Congress must protect the American people’s choice to purchase affordable vehicles that are right for them and their families and that doesn’t place US auto manufacturers at an additional competitive disadvantage vis-à-vis China. The Biden Administration’s rush-to-green agenda is doing precisely that by handing China the keys to America’s energy and auto future while simultaneously imposing an unnecessary burden on American families who are already struggling to pay their bills due to record inflation and the highest seasonal gas prices in over a decade.
The Biden Administration, in partnership with California and other states, is considering a plan that would require all new vehicles sold to be 100 percent electric by 2035. While the goal of reducing carbon emissions is commendable, this approach is unaffordable, impractical, and detrimental to many Americans.
As of 2022, the average transaction price of an electric vehicle (EV) was approximately $17,000 more than that of a gas-powered vehicle. This price gap presents a barrier to entry for many Americans, particularly those with limited financial resources.
Additionally, gas-powered vehicles continue to hold an edge in terms of range, towing capacity, and resilience in severe weather conditions. EVs can lose up to 40 percent of their battery charge, therefore range, in cold weather, which poses challenges in regions with harsh winters.
Another practical consideration is the availability of vehicle charging infrastructure. In many parts of the country, especially rural areas, the lack of charging stations makes EVs less practical for daily use. Without a robust charging network, the transition to EVs becomes a daunting task. Furthermore, there are concerns about the potential strain on the electric grid with a rapid expansion of EVs. This could compromise grid reliability, leading to blackouts and other related issues. Even with more charging stations, we must consider the time it takes to fully charge an all-electric vehicle, which is impractical for most drivers traveling any distance beyond local.
Finally, the issue of China’s dominance in the supply chain for critical minerals used in EV production cannot be overlooked. China controls a significant portion of lithium-ion batteries, lithium, cobalt, and graphite, which are vital components of EVs. Dependence on China for these resources raises national security concerns and could limit America’s autonomy in this crucial industry and the CCP’s ability to rapidly overtake the U.S. in production of electric vehicles. The CCP may also withhold batteries or metals and minerals necessary to build batteries and electric vehicles domestically.
This week, House Republicans passed H.R. 1435, the Preserving Choice in Vehicle Purchases Act, to counter the Biden Administration’s rush-to-green agenda. The central principle behind H.R. 1435, led by Rep. John Joyce (PA-13), is to empower American consumers to make choices that align with their needs and financial capabilities. It seeks to prevent the Environmental Protection Agency from granting California’s waiver request if it restricts the sale or use of vehicles with internal combustion engines. This move aims to ensure that individuals and families have access to a variety of vehicle options.

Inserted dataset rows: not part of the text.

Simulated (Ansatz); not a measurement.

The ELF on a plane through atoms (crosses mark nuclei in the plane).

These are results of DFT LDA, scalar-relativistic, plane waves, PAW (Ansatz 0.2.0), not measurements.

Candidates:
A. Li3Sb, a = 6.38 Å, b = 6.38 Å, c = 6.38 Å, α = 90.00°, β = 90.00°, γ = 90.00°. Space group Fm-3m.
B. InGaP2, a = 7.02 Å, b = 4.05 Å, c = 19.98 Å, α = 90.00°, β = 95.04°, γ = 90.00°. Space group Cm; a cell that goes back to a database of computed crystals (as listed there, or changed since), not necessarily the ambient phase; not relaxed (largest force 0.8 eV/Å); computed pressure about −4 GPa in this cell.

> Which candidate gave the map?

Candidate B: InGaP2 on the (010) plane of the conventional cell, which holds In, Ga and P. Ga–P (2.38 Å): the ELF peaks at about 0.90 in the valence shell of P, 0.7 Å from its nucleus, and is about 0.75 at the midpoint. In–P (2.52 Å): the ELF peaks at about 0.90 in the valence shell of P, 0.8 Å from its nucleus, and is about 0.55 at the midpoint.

Any transition to clean energy must be approached with careful consideration of the economic, practical, and security implications. H.R. 1435, the Preserving Choice in Vehicle Purchases Act, seeks to strike a balance between environmental goals and individual freedoms, aiming to protect American interests and ensure that consumers can choose the vehicles that best suit their needs and financial circumstances. As this debate unfolds, it is essential to keep these diverse perspectives in mind to arrive at a well-informed decision for the future of American transportation.